After a tumultuous start to the week, which saw equity markets tumble on Monday amid tariff fears and a flurry of Trump tweets attacking Amazon, stocks recovered to close in the green each of the next three days.
The S&P 500 (+0.69%), Dow Jones Industrial Average (+0.99%) and Nasdaq (+0.49%) all rose on Thursday, while the dollar gained and Treasuries fell.
After digesting the news of proposed tariffs, investors are evidently reverting to the position they have held consistently since Trump took office: the president is more bark than bite.
Reports over the past several months have suggested that the president has become emboldened to trust his instincts over the protestations of advisors, which may have contributed to the market jitters. But on tariffs, White House officials, including Commerce Secretary Wilbur Ross and economic advisor Larry Kudlow, have signaled that they are merely a bargaining tactic.
“You know, there are carrots and sticks in life, but he is ultimately a free trader,” Kudlow said of Trump on Wednesday, after acknowledging the possibility that tariffs may not be implemented in the end. “he wants to solve this with the least amount of pain,” he added.
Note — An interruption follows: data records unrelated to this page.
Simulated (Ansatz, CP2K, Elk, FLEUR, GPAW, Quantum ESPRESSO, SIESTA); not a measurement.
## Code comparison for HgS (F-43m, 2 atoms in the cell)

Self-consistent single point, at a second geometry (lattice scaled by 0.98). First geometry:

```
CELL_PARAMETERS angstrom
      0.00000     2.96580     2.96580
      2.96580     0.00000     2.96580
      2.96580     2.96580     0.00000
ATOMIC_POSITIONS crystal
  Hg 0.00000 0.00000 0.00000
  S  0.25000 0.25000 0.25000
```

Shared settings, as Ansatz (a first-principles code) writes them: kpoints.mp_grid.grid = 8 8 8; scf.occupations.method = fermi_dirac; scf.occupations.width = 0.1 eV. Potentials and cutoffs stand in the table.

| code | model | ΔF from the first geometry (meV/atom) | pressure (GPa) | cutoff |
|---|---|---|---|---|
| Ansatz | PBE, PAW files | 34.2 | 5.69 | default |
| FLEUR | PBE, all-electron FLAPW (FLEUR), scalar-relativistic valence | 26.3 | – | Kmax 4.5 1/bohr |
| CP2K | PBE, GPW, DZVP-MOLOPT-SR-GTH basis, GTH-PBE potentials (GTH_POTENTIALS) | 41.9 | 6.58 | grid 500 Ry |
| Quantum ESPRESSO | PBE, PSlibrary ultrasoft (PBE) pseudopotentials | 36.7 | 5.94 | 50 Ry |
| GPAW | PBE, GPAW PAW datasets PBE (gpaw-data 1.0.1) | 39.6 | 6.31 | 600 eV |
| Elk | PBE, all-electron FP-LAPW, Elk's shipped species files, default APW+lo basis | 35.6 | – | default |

There is also question regarding just how disruptive the proposed tariffs would be. Analysis from Goldman Sachs published on Thursday found that the impact from both the US and Chinese tariff proposals would be limited. The US list, for instance, is heavily weighted toward component products that are not used in assembly in the US. High-volume end-use technology exports were largely spared in order to limit the pain felt by the US consumer.